Flight Strategy Of Seagulls Could Help In Planning Flights Paths For Drones, Unmanned Aerial Vehicles

Researchers from Swansea University and Department of Aerospace Engineering, University of Bristol discovered that the flight strategies of the seagulls could help when planning flight paths for unmanned aerial vehicles (UAV) and drones. The team examined how gulls use the rising air made by buildings to fly without flapping.

The study was printed in the Royal Society Publishing. It was led by Emily L.C. Shepard, Senior Lecturer  from Department of BioSciences in Swansea University, Cara Williamson and Shane P. Windsor from Department of Aerospace Engineering in the University of Bristol.

The team of researchers used computational fluid dynamic models to monitor how gulls reacted to airflows around the buildings. They said that birds systematically changed their flight trajectories with wind conditions to exploit updraughts over features as a row of low-rise buildings. They further said that human activities can change patterns of space-use in flying birds by altering the profitability of the airscape.

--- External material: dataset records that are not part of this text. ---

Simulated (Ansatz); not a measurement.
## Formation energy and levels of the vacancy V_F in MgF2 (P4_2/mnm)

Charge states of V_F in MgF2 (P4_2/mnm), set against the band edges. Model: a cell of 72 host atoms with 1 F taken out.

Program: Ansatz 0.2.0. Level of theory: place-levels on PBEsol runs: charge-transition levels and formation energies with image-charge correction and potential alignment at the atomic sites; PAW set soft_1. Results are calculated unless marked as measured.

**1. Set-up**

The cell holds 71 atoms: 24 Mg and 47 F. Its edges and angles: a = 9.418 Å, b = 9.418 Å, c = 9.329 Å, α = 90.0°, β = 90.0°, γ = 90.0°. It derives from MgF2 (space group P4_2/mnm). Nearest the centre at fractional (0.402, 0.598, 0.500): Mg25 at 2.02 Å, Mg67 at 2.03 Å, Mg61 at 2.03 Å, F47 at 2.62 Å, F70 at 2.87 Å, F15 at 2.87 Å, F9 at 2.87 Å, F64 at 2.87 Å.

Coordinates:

The researchers found that gulls varied their position to select a narrow range of updraught values, rather than using the strongest updraughts available. Their precise positions were consistent with a strategy to heighten their velocity control in gusty conditions. The flight strategies as these could aid unmanned aerial vehicles to manage complex airflows, which have profound implications for flight control and energy use. This could also lead to a shift in theory on the way ecologists view the urban environment.

Shepard explained that this interesting flight strategy doesn't only help in understanding the lives of gulls. This could also prove useful when planning flight paths for drones or unmanned aerial vehicles (UAVs) in urban landscapes. "So next time you are feeling ill-disposed towards gulls soaring in city spaces, possibly shielding your ice-creams as you stroll along the seafront, stop a moment to appreciate the complex decisions that these feathered pilots are making, second by second, as they respond to their continually changing aerial environment, in ways that engineers can, for now, only dream of," Shepard told IFL Science.